By Geoffrey Smith
Investing.com -- For most of the last few years, UBS Group (SIX:UBSG) has been one of the few European banks that could be relied upon to pay its way in a world of cripplingly low interest rates. But even that seems less certain after the Swiss giant’s latest quarterly update.
The investment case for UBS has long been that its reliance on managing the wealth of the world’s ultra-rich makes it immune to cycles in parts of the banking industry reserved for mere mortals such as lending, investment funds and even (gasp) investment banking. But with performance at the investment bank and the core lending business faltering, that's becoming a tougher ask - as the bank acknowledged on Tuesday with a new, lower set of medium-term targets.

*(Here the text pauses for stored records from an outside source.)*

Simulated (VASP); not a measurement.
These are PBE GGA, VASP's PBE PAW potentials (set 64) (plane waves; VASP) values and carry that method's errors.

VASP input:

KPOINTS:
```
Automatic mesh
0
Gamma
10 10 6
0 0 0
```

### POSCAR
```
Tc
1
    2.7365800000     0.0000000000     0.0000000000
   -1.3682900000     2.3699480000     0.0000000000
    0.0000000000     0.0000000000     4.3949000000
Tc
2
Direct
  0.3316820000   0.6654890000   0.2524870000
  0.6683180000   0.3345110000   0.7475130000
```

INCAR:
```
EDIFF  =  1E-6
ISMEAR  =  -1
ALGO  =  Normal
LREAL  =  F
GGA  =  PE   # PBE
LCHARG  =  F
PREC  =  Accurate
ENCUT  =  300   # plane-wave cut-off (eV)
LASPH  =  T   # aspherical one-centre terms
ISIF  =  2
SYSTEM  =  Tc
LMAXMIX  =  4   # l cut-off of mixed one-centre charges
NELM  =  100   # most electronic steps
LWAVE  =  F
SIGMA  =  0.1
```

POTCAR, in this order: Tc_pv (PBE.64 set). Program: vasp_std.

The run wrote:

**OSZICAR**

UBS stock fell 5.1%, the most of any bank in Europe on Tuesday, to their lowest in over a month. The benchmark Stoxx 600 lost 0.7% to 421.02, while the Swiss SMI index was actually the best performing across the continent with a loss of only 0.3%. That often happens on down days in Europe, given the heavy weighting of defensive stalwarts such as Nestle, Roche and Novartis. Elsewhere, the German DAX fell 0.5% and the FTSE 100 fell 1.2%, as sterling rebounded on stronger-than-expected labor market data.
UBS's profit before tax fell 7% in 2019, and the bank missed most of its targets from operating costs to profitability. Return on core equity fell to 12.4%, missing its target of 15% by a wide margin. The bank announced a new target range of 12%-15%. Conspicuously, it made no mention of any further share buybacks once its current program is completed.
Of course, even a 12% return on equity is something that the likes of Germany’s big banks can only dream of. And the crucial wealth management division did manage to eke out a further 4% gain in pretax profit for the year overall, while the more mundane asset management business posted an even stronger 17% increase.
However, the group’s investment bank saw profit fall 37%, not least due to another $110 million charge in the fourth quarter against goodwill that reflects the fading power of the brand in investment banking.
UBS tried to put a brave face on the coming year, saying that “clients are more active, which should lead to an improvement in transaction-related revenues,” and adding that higher asset prices should boost the commissions it gets on managing all those multi-billion-dollar fortunes.
But it still struck a note of foreboding with regard to the year ahead, specifically noting that “low and persistently negative interest rates and expectations of continuing easy monetary policy will continue to provide some headwinds to net interest income.” That update comes against a background of increased speculation that the Swiss National Bank will take fresh action to stop the franc rising any further against the euro and dollar. The SNB already runs the world’s most savage negative interest rate regime, with a key rate at 0.75%.